Dell And Intel To Open Xeon Phi Centres Of Competence

Researchers will be able to get to grips with parallel computing ahead of Xeon Phi release

On Thursday, Dell and Intel announced plans to open two Product Centres of Competence (PCC) at the University of Cambridge, to serve as testbeds for Intel’s  Xeon and Xeon Phi processors.

The Centres will offer High Performance Computing (HPC) training and the latest hardware to the European scientific research community, and are expected to open their doors before the end of the year.

Supercomputer wonderland

The PCCs will promote Intel’s Many Integrated Core (MIC) supercomputer architecture and Xeon Phi (earlier known as Knights Corner), a coprocessor which provides one teraflop of performance trough a card occupying just one PCIe slot.

The technology, announced in June, has already been dubbed a “Supercomputer on a Chip”, and is expected to go into production later this year.

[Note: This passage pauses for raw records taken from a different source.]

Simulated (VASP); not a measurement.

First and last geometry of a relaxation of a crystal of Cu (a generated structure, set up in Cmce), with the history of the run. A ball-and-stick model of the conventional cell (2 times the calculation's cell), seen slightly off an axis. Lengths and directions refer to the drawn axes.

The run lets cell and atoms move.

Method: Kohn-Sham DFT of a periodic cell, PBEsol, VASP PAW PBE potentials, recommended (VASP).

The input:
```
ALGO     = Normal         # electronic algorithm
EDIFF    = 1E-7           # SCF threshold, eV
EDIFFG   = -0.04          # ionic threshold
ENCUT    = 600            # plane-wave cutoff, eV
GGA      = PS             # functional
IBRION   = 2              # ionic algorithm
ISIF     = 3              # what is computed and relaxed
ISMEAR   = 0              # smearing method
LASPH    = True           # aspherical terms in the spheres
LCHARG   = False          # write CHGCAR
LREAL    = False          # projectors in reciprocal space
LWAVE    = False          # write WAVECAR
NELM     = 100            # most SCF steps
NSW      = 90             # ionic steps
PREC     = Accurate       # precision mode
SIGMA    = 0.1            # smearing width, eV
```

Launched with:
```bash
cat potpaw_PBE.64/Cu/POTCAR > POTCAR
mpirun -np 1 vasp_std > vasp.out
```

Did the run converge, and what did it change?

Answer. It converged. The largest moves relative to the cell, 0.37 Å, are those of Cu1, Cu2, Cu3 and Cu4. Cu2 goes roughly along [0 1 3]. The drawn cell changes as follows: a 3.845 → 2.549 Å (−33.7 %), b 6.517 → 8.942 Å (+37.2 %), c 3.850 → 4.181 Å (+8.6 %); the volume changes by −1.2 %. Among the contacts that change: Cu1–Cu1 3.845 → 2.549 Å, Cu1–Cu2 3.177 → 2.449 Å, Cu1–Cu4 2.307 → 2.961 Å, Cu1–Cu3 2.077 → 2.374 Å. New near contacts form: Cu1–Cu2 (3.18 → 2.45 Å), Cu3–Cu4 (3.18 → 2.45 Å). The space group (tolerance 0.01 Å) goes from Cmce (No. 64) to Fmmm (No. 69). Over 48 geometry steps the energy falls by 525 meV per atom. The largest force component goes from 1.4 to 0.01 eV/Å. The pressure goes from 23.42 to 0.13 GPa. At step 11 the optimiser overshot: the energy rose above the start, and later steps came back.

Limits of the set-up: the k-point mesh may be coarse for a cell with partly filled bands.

Intel Xeon has been a staple of workstation, server, and embedded system markets since the late nineties. Xeon Phi coprocessors use the same well established programming language and tools, but excel at “highly parallel applications” – specialised tasks which require complex mathematical calculations.

In order to drive quicker adoption of Xeon Phi, the two Intel PCCs will enable researchers to learn, optimize and test their code using Intel Xeon and future MIC products.

The aim is to prepare the scientific community for the launch of the first generation of the Xeon Phi family of products, so this coprocessor can be used immediately as a production tool.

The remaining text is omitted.